After the tour we hurried to a picnic area for a restoring bite to eat. There were two women there and we got chatting. They had come to Kalgoorlie to drive trucks in the Super Pit. “I don’t like the idea of mining, but someone’s going to do it,” one of them told me with a wink. “I just want to drive the biggest truck in the biggest hole!” I ate the last piece of shortbread, feeling relieved.

Women can drive trucks, and sewing machines too. The shock and surprise the miner’s comments elicited speak more of how out of place they are than the horror of their truth. Surely the discomfit we feel in the face of sexism points to the gains that have been made from the world where women were allowed sewing machines but definitely not trucks or heavy machinery. That doesn’t mean that old attitudes don’t die hard, or that there aren’t still inequalities in the realm of gender relations, but it does mean that we don’t have to all be domestically inclined. I like to think of my Nana as a happy housewife, but despite her bright and curious mind and her passion for language, she never had the opportunities I have had to study and work, or to drive a truck if I can ever work out how to use a gearstick. Sometimes it feels hard to negotiate all the choices I have, but that old bastard made me realise just how lucky I am.

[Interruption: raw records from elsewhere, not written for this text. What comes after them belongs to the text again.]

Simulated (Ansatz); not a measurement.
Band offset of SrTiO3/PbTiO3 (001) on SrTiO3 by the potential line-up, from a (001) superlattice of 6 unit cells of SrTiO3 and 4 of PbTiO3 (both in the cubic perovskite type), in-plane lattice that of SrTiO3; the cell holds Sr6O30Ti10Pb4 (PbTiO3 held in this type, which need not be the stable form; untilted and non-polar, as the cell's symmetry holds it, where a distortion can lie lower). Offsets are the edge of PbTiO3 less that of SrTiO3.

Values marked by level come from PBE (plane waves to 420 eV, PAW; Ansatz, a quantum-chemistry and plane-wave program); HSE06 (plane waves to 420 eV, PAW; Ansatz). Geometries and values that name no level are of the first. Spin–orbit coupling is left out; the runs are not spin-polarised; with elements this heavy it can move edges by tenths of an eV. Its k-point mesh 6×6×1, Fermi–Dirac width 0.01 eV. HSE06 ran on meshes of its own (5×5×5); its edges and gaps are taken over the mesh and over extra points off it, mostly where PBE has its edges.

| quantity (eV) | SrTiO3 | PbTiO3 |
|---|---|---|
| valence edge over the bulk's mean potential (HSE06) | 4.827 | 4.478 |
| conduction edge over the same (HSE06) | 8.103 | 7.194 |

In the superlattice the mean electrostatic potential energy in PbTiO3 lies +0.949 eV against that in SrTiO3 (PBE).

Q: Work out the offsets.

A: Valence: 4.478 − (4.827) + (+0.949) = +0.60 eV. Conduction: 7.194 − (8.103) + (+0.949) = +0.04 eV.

2 comments on “Mining Trucks & Sewing Machines

  1. As women today we are lucky, because while the stereotypes are still around, they are disappearing. I love the fact that I can crochet and bake and at the same time be an engineer working in a male dominated industry. I’ve worked on mining and construction sites, I’ve been the only woman in my workplace and I’ve sat and had a beer with the boys. I’ve had opportunities that my Nan didn’t have, and I hope future generations get even more opportunities.

    Do you want to know the funny thing about women driving mining trucks? Rumour has it that women drive the mining trucks better than men, and the wear and tear on the machine is less. Sounds like a good thing to me.